BY JILLIAN JORGENSEN
Police and federal Drug Enforcement Administration officers shut down a budding marijuana farm on Joppa Hill Road on Thursday, July 16, seizing 139 plants and arresting one Manchester man that police said was the lead grower.
The arrest came after a two-month investigation that was a collaboration between the DEA’s high-intensity drug area task force and Bedford police.
The investigation began after Hooksett police received a tip about the growing operation. “I think all agencies involved did a very good job,” Police Chief David C. Bailey said.
Detective Matt Fleming said that, had the plants matured, they would have been worth more than $100,000. “It’s pretty substantial, especially for this area,” Fleming said.
Each plant yields about 1 pound of marijuana, he said. “Right now, the plants are starting to show size, shape and form,” he said. “These were only going to get bigger.”
John Anjim, 38, of Penacook Street in Manchester was charged with conspiracy to manufacture a controlled drug, possession of a controlled drug with intent to distribute and transporting drugs in a motor vehicle. Police said they found marijuana and pills in his car, and marijuana and cash in his apartment.
Anjim is being held on $15,000 cash or corporate surety bond at the Valley Street Jail, Fleming said. He is scheduled to be arraigned on July 27 in Merrimack District Court, police said.
Fleming said the property on Joppa Hill Road belonged to “an associate” of Fleming’s, but would not say whether the property owner was aware of the operation.
“We feel we’ve been successful in making an arrest of the primary person responsible for growing there,” he said.

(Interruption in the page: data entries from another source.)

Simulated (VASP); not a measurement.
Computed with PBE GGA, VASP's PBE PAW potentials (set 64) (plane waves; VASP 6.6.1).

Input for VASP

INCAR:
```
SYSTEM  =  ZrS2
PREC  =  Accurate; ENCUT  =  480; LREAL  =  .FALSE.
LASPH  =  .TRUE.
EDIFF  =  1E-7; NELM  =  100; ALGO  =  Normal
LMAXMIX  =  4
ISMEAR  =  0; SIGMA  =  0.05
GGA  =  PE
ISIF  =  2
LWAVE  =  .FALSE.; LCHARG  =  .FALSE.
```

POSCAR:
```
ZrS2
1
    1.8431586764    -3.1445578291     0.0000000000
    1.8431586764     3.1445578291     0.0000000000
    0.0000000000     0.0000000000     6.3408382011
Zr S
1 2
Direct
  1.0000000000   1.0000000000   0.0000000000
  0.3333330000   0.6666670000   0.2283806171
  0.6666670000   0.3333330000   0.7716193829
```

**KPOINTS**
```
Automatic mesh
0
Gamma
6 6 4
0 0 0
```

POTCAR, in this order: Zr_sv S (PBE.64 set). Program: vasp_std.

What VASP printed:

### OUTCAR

The plants were well-hidden in a rural area, he said, but he declined to provide the address of the bust. Outdoor growth sites can be hard to hide because the plants need sunlight, and the growers need access to the plants, he said.
“They sort of fall to their own demise because they certainly need the ability to have sunlight and need to access the area for the grow to work,” he said.
He would not say where the tip came from, but said the plants would not have been noticed by neighbors. “They weren’t driving by 140 plants going, ‘Check out the grow,’” he said.